Sean Crist's Homepage | Home > Professional > Pages > Language/Region Codes | Contact |
Suppose you have a field containing language-region codes, such as en-us or ja-jp, and you want to validate this field. You can do the following:
While there are ISO standards for language codes and for region codes, there are no defined standards for language-region combinations. Any combination of language + region is legal. mn-ie (Mongolian as spoken in Ireland) or cs-jm (Czech as spoken in Jamaica) are unlikely, but just as legal as en-us or ja-jp.
However, you might want to check your field against a reasonable list of likely combinations. This page provides a free list of this type, carefully compiled by a professional linguist who works in natural language processing. In an industry context, this list will probably suffice for most practical validation purposes.
This project grew out of a work project where I had to draw together linguistic data from many different sources. I observed that language/region codes are not always correct. I needed an automated means to detect likely errors and flag them.
For example, one source of data included the code ar-ar. The language code ar means Arabic, but the region code ar means Argentina. I am not aware of any significant community of Arabic speakers in Argentina, and feel safe in considering this to be an error. Whoever created the data may have meant "Arabic as spoken in (Saudi) Arabia", or perhaps followed the model of codes such as de-de or fr-fr where the language and region codes happen to be the same.
I looked around for a suitable list to use for validation purposes, but was somewhat surprised that I could not find one. I could see from questions on sites such as Stack Overflow that others had need for such a resource. So, I decided to put together such a list myself—not just for my own immediate purposes, but rather to solve the problem generally. My aim is to include most combinations which have some likelihood of appearing in a major international commercial software product.
There can obviously be no definitive list of "likely" combinations. I think that the list below is a well-informed one, but it necessarily involved some individual judgment.
Here is how I created the list:
There are some ISO 639-1 codes which don't appear in the list below. For example, ISO 639-1 has codes for Latin, Esperanto, Manx, Fulah, and Nauru. I didn't include these languages in the list, for the simple reason that they didn't appear in any of the vendor sources that I consulted listing languages supported in actual software products. The point is not to cover every language, but rather to cover languages likely to be encountered in the context of commercial software.
The ISO codes are up-to-date as of May 2018. Be aware that the ISO does occasionally make revisions to the country codes, reflecting changing political situations.

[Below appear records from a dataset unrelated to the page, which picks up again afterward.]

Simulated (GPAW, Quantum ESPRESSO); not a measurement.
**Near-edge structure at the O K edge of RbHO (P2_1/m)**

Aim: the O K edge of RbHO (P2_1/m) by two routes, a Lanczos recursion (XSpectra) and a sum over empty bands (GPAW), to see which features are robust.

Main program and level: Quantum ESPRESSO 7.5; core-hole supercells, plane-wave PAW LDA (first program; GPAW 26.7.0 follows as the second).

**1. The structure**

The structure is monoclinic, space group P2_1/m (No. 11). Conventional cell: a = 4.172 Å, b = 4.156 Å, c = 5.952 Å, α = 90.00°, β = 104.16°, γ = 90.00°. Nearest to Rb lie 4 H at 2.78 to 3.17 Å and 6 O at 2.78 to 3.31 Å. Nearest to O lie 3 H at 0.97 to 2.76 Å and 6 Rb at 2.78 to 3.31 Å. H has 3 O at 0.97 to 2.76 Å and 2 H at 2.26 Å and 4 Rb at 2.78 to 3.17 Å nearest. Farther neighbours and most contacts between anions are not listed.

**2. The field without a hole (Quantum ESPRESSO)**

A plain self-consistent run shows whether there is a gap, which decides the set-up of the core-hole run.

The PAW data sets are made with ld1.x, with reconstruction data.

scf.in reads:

To the best of my knowledge, the information in the list is accurate as of May 2018. However, I make no guarantees regarding the list. I also don’t guarantee that I will keep the list continuously updated to reflect changes in the ISO standards. Reports of mistakes are of course welcome.
Under U.S. copyright law, facts cannot be copyrighted. A collection of facts can sometimes be copyrighted if the author exercised substantial creativity in the selection or arrangement of facts. In the unlikely event that I created any copyrightable interest in the list, I hereby assign the list to the public domain.
Also, I confirmed that my employer is making no intellectual property claim regarding the list under the terms of my employment contract. So, you can use the list as you please.
Click here for the same list as a tab-separated text file.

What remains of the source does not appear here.